By contributing writer Caleb McEwen

Why is it that on the internet, everyone is a badass? When people are typing, why do they use ten times the number of exclamation points their real-life speech patterns actually necessitate? Why will people viciously attack individuals and points of view they would never even question if confronting them face to face?

The simple answer? Anonymity.

Yes, the same technology that allows a 48-year-old man poaching wi-fi from a windowless van to set up a MySpace page as Tiffany the 15-year-old pep club member also allows normally mild-mannered citizens to become outraged, intellectual berserkers with just a few keystrokes. It's the same technology that allows porn to be a multi-billion dollar industry, even though you can't get enough public porn-supporters together to have a parade. It's the same technology that allows idiots to get scammed on eBay and Craig's List by people selling time shares on the Mir Space Station and the ghost of John Wilkes-Booth sealed in a Yoplait container.

Anonymity, my friends. It's easy to be a badass when no one knows who you are.


My kitty can also watch porn and hurl basic keyboard insults, and he only knows the meaning of CUTE AND CUDDLY.

It's like road rage. We think, “Surely no one can assail the impenetrable walls of my Kia. It is my own Korean Jericho. I will fly the bird with impunity!” Then, one fine day, you flip off that one guy who is willing to stop in the middle of traffic and walk over to your driver's side window to have a little chat about your choice of fingers. You know the guy. He's got tattoos on his neck that suggest something more complicated continuing below the collar, and his name is something ironic—like “Tiny.” He's been waiting to have this conversation all day, while you've been avoiding it your entire life. The conversation is brief.

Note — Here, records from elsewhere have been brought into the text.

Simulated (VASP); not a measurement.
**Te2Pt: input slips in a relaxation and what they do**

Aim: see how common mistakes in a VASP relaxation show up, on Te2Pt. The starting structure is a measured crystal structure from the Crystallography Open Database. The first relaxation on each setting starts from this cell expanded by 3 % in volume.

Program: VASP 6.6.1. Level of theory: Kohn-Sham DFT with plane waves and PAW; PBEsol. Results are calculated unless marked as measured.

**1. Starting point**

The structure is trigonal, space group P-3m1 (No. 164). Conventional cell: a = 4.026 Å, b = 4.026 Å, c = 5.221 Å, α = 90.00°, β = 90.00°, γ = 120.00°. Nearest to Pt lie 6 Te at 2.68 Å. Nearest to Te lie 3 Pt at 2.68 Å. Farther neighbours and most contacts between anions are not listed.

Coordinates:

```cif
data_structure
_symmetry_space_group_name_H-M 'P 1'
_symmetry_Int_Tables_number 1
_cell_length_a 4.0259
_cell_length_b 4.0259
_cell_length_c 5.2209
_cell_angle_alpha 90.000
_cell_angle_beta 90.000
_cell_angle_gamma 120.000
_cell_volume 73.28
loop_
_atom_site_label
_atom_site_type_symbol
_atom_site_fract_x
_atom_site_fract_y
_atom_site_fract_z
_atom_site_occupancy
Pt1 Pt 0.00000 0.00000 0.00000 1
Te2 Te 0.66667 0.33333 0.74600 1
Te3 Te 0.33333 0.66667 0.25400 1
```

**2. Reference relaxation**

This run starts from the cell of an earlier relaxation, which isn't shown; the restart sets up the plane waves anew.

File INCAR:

The internet has empowered an entire group of people who should never have been empowered. Now, they're popping the cork on the bottled repression of a lifetime of swirlies and rejection. They're lighting the fuse and getting away. Not only does the internet give them an audience and a potentially false identity, it also gives them the means to enough watered-down information to think themselves experts on subjects they have no business even talking about. Where else but the internet would someone who calls himself kegmeister317 engage in a heated debate over the viability of stem cell research, citing an episode of South Park as a primary source? Where else but the internet would grade schoolers attack the practicality ofLockheed's new High Altitude Airship (HAA) program? Where else but the internet would a swimsuit model be considered an authority on how to solve the country's immigration problems?

You can be certain that with rare exceptions, the more forcefully someone is speaking on a topic, the less they know about it, and the louder their response is on screen, the quieter it would be in person. If people spoke in real life the way they write on the internet, America would make the Middle East look like a singing, dancing, good-time jamboree.

There are very few badasses in the world—and I'm talking genuine badasses. You want to know who is a genuine badass? I'll give the example I always use: the 5'1” guy who's working the door at a Tijuana disco—he's a badass. He's only got one arm and one good eye, and he weighs 142 pounds, but he will beat you like you stole his cookie. You could stab him in the stomach, and he would pull out his own colon andchoke you with it. He's a badass.

The gangsta-talking frat boy wearing the Abercrombie and Fitch baseball cap and calling you “bitch” in TGI Friday's—he is not a badass. He doesn't even really know what a badass is. However, you can be sure he has a screen name that sounds something like “omegaterminatorX”or “frontierjusticerobot.” After a fight with our friend from south of the border, there will not be enough left of this guy to fill one of his Lugz.

Here are some guidelines to bring us all back to reality:

– If you have ever paid for bottled water of any kind, you are not a badass.


– If you can name any type of unpasteurized cheese, you are not a badass.

– If you blog mercilessly, yet never use your real name, you are not a badass.

– If anyone has ever turned around abruptly and asked, “What the hell did you just say to me?” and you have responded in anyway other than repeating the exact same thing you just said, only louder and more slowly, while pretending to use sign language, you are not a badass.

– If you have any sort of opinion whatsoever concerning Britney Spears, you are not a badass.

– If you have never actually kicked someone's ass, you are not a badass.

– If you have never had your ass kicked, you are not a badass—if you fight enough to be a badass, you have to lose sooner or later.

My point is that sooner or later, your fantasy life will have to confront your real life. Will you be ready?